Safe subgame solving: the breakthrough in computer poker
TL;DR: A breakthrough paper in computer poker is poorly written. I try to explain it better. Intended readership: People who care about technical details in obscure game-playing AI algorithms
In early 2017, Carnegie Mellon University researchers created an AI that finally beat top humans at 1 vs 1 poker. This happened to comparatively little fanfare when compared to DeepMind’s sucesses in Go.
I think there are two reasons for this. First, Poker wasn’t seen as a “AI holy grail” the way Go has been. Second, Libratus used what we could call “classical AI” techniques (an iterative algorithm called CFR) instead of deep learning, thus missing the deep learning hype.
That said, the main breakthrough that made Libratus is can be generalized fairly easily. But first, we must talk a little about the theory and architecture behind AlphaGo [1] and modern poker bots.
Games like Go or poker are thought of in terms of their game tree. Go’s tree is straightforward: At each node you have a branch per possible place you could put a stone at. Poker’s tree is a bit more complex because of hidden information, where situations with equivalent information are grouped together in information sets. Both trees are huge – $10^160$ for 1 vs 1 Texas Hold’em and $10^170$ for Go.
The problem in making bots for these games is the top of the tree; solving small sub-trees at the bottom is easy to do. AlphaGo and classic chess bots solved this problem by copying moves by top humans [2]. Poker bots haven’t found a similar method for the top of the tree. Instead, they use “abstraction methods”: lower the branching factor (reduce the number of allowed bets in the tree) and prune parts of the tree that are unhelpful as fast as possible. [3]
This is bad because the quality of the strategy degrades quickly down the tree if you are using a single algorithm to solve the whole tree. The solution Libratus brings to this problem is to resolve subtrees we get to at runtime for stronger strategies.
Resolving subgames you reach at runtime won’t work with the naive method in a game of imperfect information, because you have to carry assumptions about the missing information with you from the “top of the tree” strategy. In this case, resolving will simply overfit your resulting strategy to those (very likely incorrect) assumptions about the opponent’s behavior. This naive resolving can, in theory, harm your strategy’s results.

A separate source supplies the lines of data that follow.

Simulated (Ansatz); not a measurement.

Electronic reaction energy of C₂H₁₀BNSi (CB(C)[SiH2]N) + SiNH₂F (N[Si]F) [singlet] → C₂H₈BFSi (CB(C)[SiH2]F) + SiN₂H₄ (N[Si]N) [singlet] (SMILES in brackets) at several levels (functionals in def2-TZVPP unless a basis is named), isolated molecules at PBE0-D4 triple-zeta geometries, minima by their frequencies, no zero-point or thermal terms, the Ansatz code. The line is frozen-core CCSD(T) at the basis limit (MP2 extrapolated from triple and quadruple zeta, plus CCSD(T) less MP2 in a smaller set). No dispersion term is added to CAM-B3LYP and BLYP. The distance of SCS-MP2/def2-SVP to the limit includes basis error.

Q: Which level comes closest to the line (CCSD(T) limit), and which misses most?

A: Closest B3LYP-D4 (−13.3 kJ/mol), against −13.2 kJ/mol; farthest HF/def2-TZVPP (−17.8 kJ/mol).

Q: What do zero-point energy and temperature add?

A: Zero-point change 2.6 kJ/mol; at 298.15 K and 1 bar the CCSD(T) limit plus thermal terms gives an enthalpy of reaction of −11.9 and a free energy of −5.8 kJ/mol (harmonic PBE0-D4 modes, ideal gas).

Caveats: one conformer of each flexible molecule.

The solution to this problem is quite elegant [4]. You resolve the subgame in the most adversarial environment possible. To do that, say we are resolving a subgame where the root node is our action. We first add a new root node above the original subgame root node of the subgame which is an opponent’s action. In this new node, the opponent gets to choose which private poker hand he gets to the subgame with [5].
Then, we get the value of the option to “opt out” of the subgame for each private hand of the opposing player, which should net him the same payoff as if he did in the tree above the subgame. We substract those values from his payoffs if he chooses to enter the subgame with that particular hand. This turns out to be equivalent to solving the minimax of the game taking in account the payoffs of the opponent from one level above, which is “safe” in that it can only improve a given strategy for a subgame.
The great thing about this trick is that it’s applicable generally to imperfect information games – so I would expect to see it used in AlphaZero type approaches for imperfect information games in the future.
The 2016 original alphaGo. We’ll talk about the alphaZero algorithm another day. ↩︎
With opening books by chess bots and supervised learning on human expert games for alphaGo ↩︎
One notable exception to this has been the deepstack bot which works similarly to alphago using supervised learning at the top of the tree. ↩︎
If you can discern it in this sadly very poorly written paper ↩︎
Formally, the opponent chooses the particular information set the subgame starts at. He should converge to a mixed strategy choosing between his un-dominated information sets ↩︎